When it’s what you’re selling to clients, it’s useful to have a definition of creativity though, rather than a memory of energy in a room. So Andrew shared that he “spent about a week” working out what his definition of creativity is. He landed on this: 

"Creativity is the process of having and making ideas."

He broke that down further. Having ideas consists of imagination – “a new way of doing something” – and communication – “a new way of explaining something (new)”. Making those ideas comes afterwards.

People say ideas are fragile, Andrew disagrees. "I think they're slippery," he said. “They don't break, they just get away from you.” He conjured the image of the Romantic poet having to run down a mountain to get a pen and paper before the idea disappeared. “I sort of believe it all,” he said.

"I guess I am a management consultant, I've come up with a framework." It says that the process of an idea has two parts:
1. What to say
2. How to say it

Both are creative skill sets. And both are required. In part one, “get it down” is the task that Andrew knows “gives creatives the sweats” – the bit where they have to synthesise ideas that have been swirling around a brief into a tight paragraph of prose based on cultural, human, market and brand truths. "We use that structure all day, every day,” said the Deloitte Digital CCO.

The second part of the framework, once you’ve got it down, is “lift it up” – how do you want to express that thought? 

Even though Deloitte pays Andrew’s salary, he confessed that "they work for me in my mind." He has an agenda that he's created and the huge corporation he works for allows him to pursue that.

What he wants to do, and Deloitte allows him the resources to do is: "Take the idea out of advertising and put it in the centre of business." That's what he says all the time. But he worries that the advertising industry is “losing that superpower.” It’s powerful and very welcome (“for the right price”) in businesses. “What if you take that peripheral power and put it right at the heart?”

People like Andrew think a brand is a financial asset ("course we do,” he said with a wry smile). And that, he said, is why he got into Deloitte – he could get into the brand, not just the advertising. It was also a way that he thought he could help brands change themselves for a more sustainable future.
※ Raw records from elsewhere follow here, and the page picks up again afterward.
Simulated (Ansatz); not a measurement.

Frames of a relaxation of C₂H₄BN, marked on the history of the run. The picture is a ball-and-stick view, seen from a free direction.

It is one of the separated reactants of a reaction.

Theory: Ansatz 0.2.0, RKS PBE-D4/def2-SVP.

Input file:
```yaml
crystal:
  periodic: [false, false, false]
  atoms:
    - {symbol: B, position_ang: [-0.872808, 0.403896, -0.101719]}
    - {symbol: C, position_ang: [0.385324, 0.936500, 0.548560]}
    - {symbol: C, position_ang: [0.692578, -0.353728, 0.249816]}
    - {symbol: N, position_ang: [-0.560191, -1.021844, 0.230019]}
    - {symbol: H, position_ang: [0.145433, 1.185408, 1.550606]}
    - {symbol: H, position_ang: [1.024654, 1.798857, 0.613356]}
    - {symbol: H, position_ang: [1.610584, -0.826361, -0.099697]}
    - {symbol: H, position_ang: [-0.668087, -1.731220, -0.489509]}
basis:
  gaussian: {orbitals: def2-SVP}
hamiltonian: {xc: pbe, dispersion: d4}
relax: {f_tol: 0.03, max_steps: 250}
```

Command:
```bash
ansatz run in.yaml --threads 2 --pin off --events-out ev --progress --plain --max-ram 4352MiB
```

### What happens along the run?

Together with the audience, Andrew did something not very ‘corporate beast’ at all – he led the room in a prayer for creativity, situating that line in the context of the world today. It ended with another line he always uses: "Now is the time for creativity." It’s a line that doesn’t end. But it gets more urgent as the world feels more and more in the throes of crises. The energy in the room thing he said about creativity? We felt it. And the man bringing it works for the world’s largest accountancy firms.